Testing Data Pipelines

A post on how to test data pipelines
quality assurance
data pipeline testing
testing Kafka
end-to-end testing

Deepak Ramani


September 2, 2023


September 12, 2023


Testing is one of the important phases in software development cycle before a software is turned to production.

Testing is a way to simulate and the application for all possible actions from users before delivery. It reveals flaws in development and sometimes even upto design phase. Imagine a scenario in which a user has to enter price of a product. Mistakenly they enter 1w instead of 12. If this pattern happens regularly, and in the monthly report, these numbers won’t add up at all. With testing, we can set guardrails to protect against such mistakes.

In my post, I designed a pipeline to check a Postgres DB for data changes and transport those changes through Apache Kafka and store in S3-like storage. However, I didn’t have time to write proper test cases. After publishing that post, I created unit and integration test cases. In this post we will go through how each test case was developed.

Testing Environment

In almost well setup software delivery teams, there are two environments before delivery into production – development and testing.
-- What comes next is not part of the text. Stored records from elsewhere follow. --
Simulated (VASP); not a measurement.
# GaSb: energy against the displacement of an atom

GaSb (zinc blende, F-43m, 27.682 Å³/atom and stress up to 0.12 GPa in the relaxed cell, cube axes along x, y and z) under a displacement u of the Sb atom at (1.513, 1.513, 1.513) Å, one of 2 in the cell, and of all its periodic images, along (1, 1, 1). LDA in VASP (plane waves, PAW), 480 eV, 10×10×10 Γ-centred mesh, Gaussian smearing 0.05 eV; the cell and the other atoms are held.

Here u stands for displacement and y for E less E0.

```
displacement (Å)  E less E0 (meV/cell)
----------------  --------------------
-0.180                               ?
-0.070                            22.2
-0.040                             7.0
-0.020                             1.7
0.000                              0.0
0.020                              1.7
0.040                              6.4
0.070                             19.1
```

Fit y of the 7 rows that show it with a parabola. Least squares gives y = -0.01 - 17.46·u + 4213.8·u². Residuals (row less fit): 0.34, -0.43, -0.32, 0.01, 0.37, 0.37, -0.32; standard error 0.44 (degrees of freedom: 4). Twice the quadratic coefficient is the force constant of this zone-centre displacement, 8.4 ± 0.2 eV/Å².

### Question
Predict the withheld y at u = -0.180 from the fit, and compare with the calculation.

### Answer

In our case, the architecture as shown below, there are source and sink systems with Apache Kafka in the middle. The Debezium connects source database(DB) to Kafka. Testing the data pipeline shouldn’t affect development environment or live environment. So we will setup a testing environment that mimics the live environment – using a different port numbers, source DB, topics, buckets.

In the first part of testing, we will do unit and integration for the source systems - Fake datagen and source Postgres DB

Full project is located here.

Source system

Source system in our case is just two components – a python script that generates data and Postgres database that stores the generated data. With automated testing, we will do checks on individual component – unit tests, a combined test – integration test.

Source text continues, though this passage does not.